Speaking from experience, award-winning television broadcaster Dwight Drummond implored students at a Black History Month celebration last week not to allow their neighbourhoods to define them.
He transitioned from public housing in the Lawrence Ave. E. and Allen Rd. community, sometimes referred to as “The Jungle”, to become a public broadcaster who last week won a Canadian Screen Award for Best Local Newscast.
“I had a lot of people around me that were making bad choices,” he told Lord Dufferin Public School students at the Toronto Police Service and the Chief’s Black Community Consultative Committee event. “Dealing drugs come with the occupational hazard of death. I am telling you guys this because I grew up in a neighbourhood which had a lot of that stuff around me. The best choice I made in life was not to get caught up in the world of drugs, guns and gangs that were there where I was growing up.”

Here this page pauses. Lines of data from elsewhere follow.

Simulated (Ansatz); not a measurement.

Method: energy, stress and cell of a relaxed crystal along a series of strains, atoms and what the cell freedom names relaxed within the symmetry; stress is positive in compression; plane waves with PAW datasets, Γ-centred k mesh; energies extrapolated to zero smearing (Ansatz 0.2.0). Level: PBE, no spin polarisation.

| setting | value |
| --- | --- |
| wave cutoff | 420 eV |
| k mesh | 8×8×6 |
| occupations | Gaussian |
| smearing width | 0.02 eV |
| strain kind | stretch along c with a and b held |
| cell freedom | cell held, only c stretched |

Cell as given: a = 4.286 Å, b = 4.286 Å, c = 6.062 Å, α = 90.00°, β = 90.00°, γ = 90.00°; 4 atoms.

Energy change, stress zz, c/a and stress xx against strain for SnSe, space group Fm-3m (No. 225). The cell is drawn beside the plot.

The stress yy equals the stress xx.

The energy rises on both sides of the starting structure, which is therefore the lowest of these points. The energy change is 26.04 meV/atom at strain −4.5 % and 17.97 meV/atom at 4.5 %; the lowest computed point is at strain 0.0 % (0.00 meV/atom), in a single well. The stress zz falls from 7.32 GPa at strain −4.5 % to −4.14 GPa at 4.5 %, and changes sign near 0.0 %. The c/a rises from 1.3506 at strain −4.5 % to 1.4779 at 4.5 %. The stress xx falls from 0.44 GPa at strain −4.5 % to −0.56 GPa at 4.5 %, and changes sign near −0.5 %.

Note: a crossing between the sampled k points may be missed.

The Ryerson University graduate was raised by a single mother who insisted he take advantage of the opportunities Canada offers.
“I worked at a bakery making hollow bread and I got a post-secondary education which can be the difference between making it and being left behind,” the married father of two daughters said. “Your lives hold the potential to achieve what your talents would allow. By applying yourself, you can make the seemingly impossible probable. Don’t be ashamed of being smart. Enjoy reading, writing and academics which is the foundation in our society that everything is built on. It’s important that you dream big and not be afraid of failure.
“If you take the time to prepare yourselves, I promise you there’s no limit to what you can accomplish. And when you achieve, I hope that you come back to the neighbourhood you were raised in and spread the message for the next generation coming up behind you.”
Migrating from Jamaica in 1976 at age seven, Drummond graduated from Runnymede Collegiate Institute as an Ontario scholar and worked part-time at City TV as a security guard on “Electric Circus” for two years before becoming a full-time staff member in 1991.
Five years ago, he joined CBC as the co-host of the News Toronto supper hour newscasts after two decades at City TV.
Last year, Drummond and fellow TV broadcaster, Marci Ien, created scholarships that will be awarded annually to two Ryerson University Radio & Television Arts program second-year students.
In his spare time, Drummond – who has lost several friends to gun violence – seizes the opportunity to attend community events and speak to young people, especially Black males, about the importance of becoming useful citizens.